Game Boy 008 – Terrace

“Game Boy” is a weekly column in which I write about being a game developer working in Montreal. You’ll find them all under this category, and it starts here.

I’ve now worked at Ubisoft Montréal for just over two years — my first day on the job was February 15, 2016, which is an easy date to remember since it was exactly a year before the release of the game I was hired to work on, For Honor (which released on the heart-filled February 14, 2017).

I quite enjoy working at the studio. After my first year on production, I moved over to a service team, which has also been a great experience — and it gives me a chance to work alongside a great many of our game projects, both in and out of Montreal. But the studio itself is also quite an interesting place to work in. Up until January of this year, I was working in the studio’s “main” building (yes, the studio is so big that it covers a collection of spaces in the Mile End neighborhood), called Peck. In January, our team moved over to one of the floors in a 12-story building on De Gaspé avenue.

One of my favorite things in this new space — apart from the great view we have of the city since we’re on the 12th floor — is the big open area that’s located near the location of my desk (and pictured above). With all those giant tables (and there’s another even larger one that you can’t see, in the foreground, along with a comfy couch and chairs), it’s just perfect for us to play various card games and board games either at lunch time or after work. I run a Magic: The Gathering league inside our team, and so most lunch times we’re using those long tables to play our matches. We also play other card games, as well as board games, like Gloomhaven, which I organize on a mostly weekly schedule. But I’m lucky not just for the nice space we’re afforded to play in, but also for the fact that I have so many colleagues I can convince to play with me — which I guess is not incredibly surprising when you consider that we work at a game studio.

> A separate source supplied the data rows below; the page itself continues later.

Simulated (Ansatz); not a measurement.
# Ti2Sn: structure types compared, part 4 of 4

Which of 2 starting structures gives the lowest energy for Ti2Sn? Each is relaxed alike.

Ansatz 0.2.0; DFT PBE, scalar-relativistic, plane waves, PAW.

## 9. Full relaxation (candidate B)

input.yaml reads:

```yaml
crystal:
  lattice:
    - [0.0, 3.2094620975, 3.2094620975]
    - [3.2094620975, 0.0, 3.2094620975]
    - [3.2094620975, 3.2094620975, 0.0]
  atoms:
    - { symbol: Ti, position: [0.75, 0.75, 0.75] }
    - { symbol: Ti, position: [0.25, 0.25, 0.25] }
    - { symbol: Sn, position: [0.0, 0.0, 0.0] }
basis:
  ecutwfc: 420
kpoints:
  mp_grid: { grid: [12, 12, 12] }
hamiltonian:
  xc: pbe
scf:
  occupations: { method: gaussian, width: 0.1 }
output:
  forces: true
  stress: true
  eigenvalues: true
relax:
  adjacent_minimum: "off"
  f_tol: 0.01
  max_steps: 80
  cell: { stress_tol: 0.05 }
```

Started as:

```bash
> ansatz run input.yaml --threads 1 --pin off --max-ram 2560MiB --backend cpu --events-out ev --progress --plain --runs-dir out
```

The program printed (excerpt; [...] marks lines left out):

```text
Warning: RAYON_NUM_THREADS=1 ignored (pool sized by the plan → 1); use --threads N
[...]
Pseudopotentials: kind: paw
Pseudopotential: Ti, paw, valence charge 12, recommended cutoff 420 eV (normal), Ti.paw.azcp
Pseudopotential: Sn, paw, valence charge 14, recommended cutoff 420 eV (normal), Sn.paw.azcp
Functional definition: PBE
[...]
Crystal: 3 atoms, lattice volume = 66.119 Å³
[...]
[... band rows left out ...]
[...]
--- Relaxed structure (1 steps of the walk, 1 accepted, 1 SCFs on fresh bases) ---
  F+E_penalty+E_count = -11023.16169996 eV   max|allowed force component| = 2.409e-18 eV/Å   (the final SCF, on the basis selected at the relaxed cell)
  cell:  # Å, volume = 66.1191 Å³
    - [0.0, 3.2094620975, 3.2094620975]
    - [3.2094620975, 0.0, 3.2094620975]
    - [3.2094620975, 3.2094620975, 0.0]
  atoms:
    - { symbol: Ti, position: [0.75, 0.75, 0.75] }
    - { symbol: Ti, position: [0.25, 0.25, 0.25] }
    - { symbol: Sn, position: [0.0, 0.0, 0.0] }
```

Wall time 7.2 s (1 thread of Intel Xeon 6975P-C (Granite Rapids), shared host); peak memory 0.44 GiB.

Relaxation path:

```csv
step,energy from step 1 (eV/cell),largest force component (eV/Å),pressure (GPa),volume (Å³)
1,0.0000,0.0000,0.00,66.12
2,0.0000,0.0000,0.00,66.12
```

But going back to Peck, the best feature of that 5-story building is the rooftop terrace. It’s open all summer (or rather from late spring to late fall), and on top of being a nice place to go hang out or to eat your lunch outside, the studio often organizes happy hours there — and for some of them, you can even bring a friend or family member along.

The reason I bring this up is because this week it was time for the annual winter happy hour, when they open the terrace for one special drink-up in the cold and snow. This was my third one, and although it was still pleasant — and I downed quite a few mugs of hot cider — I was a bit saddened by the lack of snow this year, although 0 degrees Celsius was definitely more agreeable than the -20 we got last year.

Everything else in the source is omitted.